Xiaomi to Sell at Least Half Its IPO Via CDRs in Shanghai
Chinese smartphone maker Xiaomi Inc. said Thursday that at least half the shares in its planned initial public offering (IPO) will be sold through Chinese depositary receipts (CDRs) on the mainland market.
Xiaomi’s planned blockbuster IPO, which is expected to raise as much as $10 billion, will be the largest since the 2014 debut of e-commerce giant Alibaba Group Holding Ltd. The Xiaomi shares are to be split between Hong Kong and Shanghai.
Beijing-based Xiaomi said CDRs will account for at least 7% of its total shares after the IPO, according to an updated prospectus (Link in Chinese) published at the website of the China Securities Regulatory Commission. CDRs are certificates issued by banks that represent equity shares traded abroad.

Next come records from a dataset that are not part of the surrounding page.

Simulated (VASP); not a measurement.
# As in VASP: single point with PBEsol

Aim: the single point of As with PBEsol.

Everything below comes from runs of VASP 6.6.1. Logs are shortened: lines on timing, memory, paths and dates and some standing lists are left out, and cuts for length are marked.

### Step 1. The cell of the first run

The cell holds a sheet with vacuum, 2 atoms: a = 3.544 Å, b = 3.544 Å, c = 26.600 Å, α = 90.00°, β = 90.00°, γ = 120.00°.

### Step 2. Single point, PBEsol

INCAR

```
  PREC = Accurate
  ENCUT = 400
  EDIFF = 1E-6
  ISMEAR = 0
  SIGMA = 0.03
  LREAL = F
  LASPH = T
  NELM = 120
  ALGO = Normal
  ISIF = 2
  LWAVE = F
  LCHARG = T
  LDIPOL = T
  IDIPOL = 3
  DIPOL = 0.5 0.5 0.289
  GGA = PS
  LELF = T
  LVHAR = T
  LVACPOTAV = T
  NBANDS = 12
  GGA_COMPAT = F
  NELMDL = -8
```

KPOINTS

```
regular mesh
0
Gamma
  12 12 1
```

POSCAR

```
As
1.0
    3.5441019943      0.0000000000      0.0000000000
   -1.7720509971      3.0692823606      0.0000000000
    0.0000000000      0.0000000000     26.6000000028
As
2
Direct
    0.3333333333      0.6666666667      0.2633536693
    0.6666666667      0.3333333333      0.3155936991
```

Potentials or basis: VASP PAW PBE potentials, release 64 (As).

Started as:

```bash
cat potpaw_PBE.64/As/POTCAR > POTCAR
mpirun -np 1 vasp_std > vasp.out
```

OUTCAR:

Xiaomi became the first tech giant to test the waters of CDR issuance, a pilot program that allows selected tech companies to bypass legal and technical barriers to listing directly on the mainland market. Xiaomi filed a CDR application on June 7, one day after regulators issued detailed guidelines to facilitate the pilot.
Xiaomi named Citic Securities Co. as its underwriter and sponsor for the CDR issuance, according to the prospectus.
The CSRC also published Thursday a response to Xiaomi’s CDR application, asking the company to submit additional documents to clarify a series of issues regarding its business operations, including whether the company’s online content services are properly licensed, weighted voting rights arrangements, details of transactions with connected parties and other matters. Under regulatory rules, Xiaomi must respond to the inquiries within 30 days to continue the process.
Xiaomi’s IPO, which may come in early to mid-July, could value the company at $70 billion to $80 billion, but the valuation is very likely to reach $100 billion on the debut day, sources close to the company said.
Analysts at several investment banks, including JPMorgan Chase, Goldman Sachs and CLSA, valued Xiaomi between $70 billion and $94 billion ahead of the IPO. Such estimates put Xiaomi’s value at 27 to 34 times projected 2019 earnings. By comparison, Apple Inc. — the world’s most valuable company with a market capitalization of $932 billion — has a multiple of 14.5. Some market analysts argued that the Xiaomi valuations are too high.
In the updated prospectus, Xiaomi also detailed a plan to spin off its Xiaomi Finance unit by issuing 60% of Xiaomi Finance’s equity as stock incentives to CEO Lei Jun and Xiaomi Finance’s management team. Xiaomi said it expected Xiaomi Finance to repay all loans to Xiaomi and become an independent company within five years.
Xiaomi Finance’s businesses include financing services for Xiaomi’s supply chain, internet small loans, and internet insurance. By the end of the first quarter, Xiaomi Finance accounted for almost 14% of Xiaomi’s total assets, and 0.9% of its revenue. As of March 31, Xiaomi has outstanding loans to Xiaomi Finance totaling 5.4 billion yuan, according to the prospectus.
Eight-year-old Xiaomi, now the world’s No. 4 smartphone maker, booked a net loss of 7 billion yuan ($1.1 billion) during the first quarter. It posted a net loss of 43.9 billion yuan for the whole of 2017.